Back

Network outage

Resolved
Full unavailability

Started 11 months ago

Timeline 6

  • Ongoing
    Sep 23, 2024 17:55 UTC+0 (11 months ago)

    There is currently a network disruption in Germany. Our technicians are working hard on a solution.

  • Investigating
    Sep 23, 2024 18:16 UTC+0 (11 months ago)

    The network connection has been restored. Our technicians are currently investigating how the problem occurred and what measures can be taken to prevent it in the future.


  • Investigating
    Sep 23, 2024 18:22 UTC+0 (11 months ago)
    The impact of this issue has been revised to Degradation

    Our technicians can no longer detect any problems. However, investigations into the incident are still ongoing. We will contact you as soon as we have more information.


  • Observing
    Sep 23, 2024 20:51 UTC+0 (11 months ago)
    The impact of this issue has been revised to No Impact

    Issue has been fully resolved around 10.04pm CEST. We're now observing the situation and will prepare the RFO which will be provided tomorrow.


  • Observing
    Sep 24, 2024 09:23 UTC+0 (11 months ago)

    On Monday, September 23, 2024 at around 18:30 CEST, one of our edge routers (ER2) in the fra1 datacenter (Frankfurt/Main, Telehouse Germany) experienced a linecard failure. Due to the redundant structure of our routing infrastructure, this incident had no impact on the external reachability of the site at this time, as the other edge router (ER1) maintained connectivity.


    In order to restore connectivity, our on-call engineering team was activated and a network technician was sent to the data center to monitor the orderly restart of the affected device on site.


    Shortly after the technician arrived at the datacenter, there was a similar outage on the remaining ER1 at around 19:55 CEST, which was handling the site's external connectivity without any remaining redundancy at this time. This second outage resulted in a complete loss of external network conncectivity.

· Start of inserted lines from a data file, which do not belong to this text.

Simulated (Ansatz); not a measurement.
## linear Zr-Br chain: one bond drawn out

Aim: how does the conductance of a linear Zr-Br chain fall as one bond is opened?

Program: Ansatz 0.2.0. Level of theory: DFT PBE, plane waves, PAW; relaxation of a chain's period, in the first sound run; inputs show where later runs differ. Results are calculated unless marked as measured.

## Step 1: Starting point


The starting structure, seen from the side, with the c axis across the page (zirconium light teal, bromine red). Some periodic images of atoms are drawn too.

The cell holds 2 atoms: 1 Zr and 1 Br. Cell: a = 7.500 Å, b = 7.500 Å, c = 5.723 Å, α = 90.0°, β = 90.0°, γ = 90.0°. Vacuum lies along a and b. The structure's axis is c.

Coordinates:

    At 18:06 CEST (approx. 9 minutes later), the technician was able to put ER1 back into provisional operation. This restored external network availability. However, the other edge router (ER2) was still out of service.


    After investigating the incident together with the manufacturer's support team, a software error was identified as the cause of the failure based on the logs. As both edge routers were initially put into operation 1-2 hours apart, the problem occurred on both devices at the same amount of power-on-hours.


    In order to solve the software problem in a lasting way, the edge router (ER2), which is still out of operation, was updated to a new software version by means of a firmware update. The update, including the associated configuration adjustments, was completed at around 21:40 CEST. In order to return the ER2 to redundant operation, a configuration adjustment to the active edge router (ER1) was necessary. However, this adjustment led to a total failure of ER1 due to the prevailing software problem, which resulted in a repeated unavailability of the external network connectivity of approx. 4 minutes.


    At 21:53 CEST, external connectivity was restored via the now updated ER2. ER1 was then restarted in order to fully restore redundant operation. At 22:05 CEST, all peering and transit connections at the fra1 (Telehouse) site were active again and network connectivity was fully redundant again.


    Currently, both edge routers are being operated on a different software version to ensure that the ER2 update does not cause any complications. Internal data traffic at the site was not affected at any time. The total downtime of 17 minutes only affected the external accessibility of the systems at the affected location.


    In the next 48 hours, after successfully verifying the functionality of ER2, we will update the firmware on ER1 as part of an emergency maintenance window. During this maintenance work, we do not expect any loss of external accessibility due to the restored redundancy. We will inform you separately about the upcoming maintenance.


  • Resolved
    Sep 25, 2024 22:02 UTC+0 (11 months ago)

    Tonight the firmware of ER1 has been updated to the same version as ER2. There was no service impact at any time. We're closing this incident as we do not expect any further issues.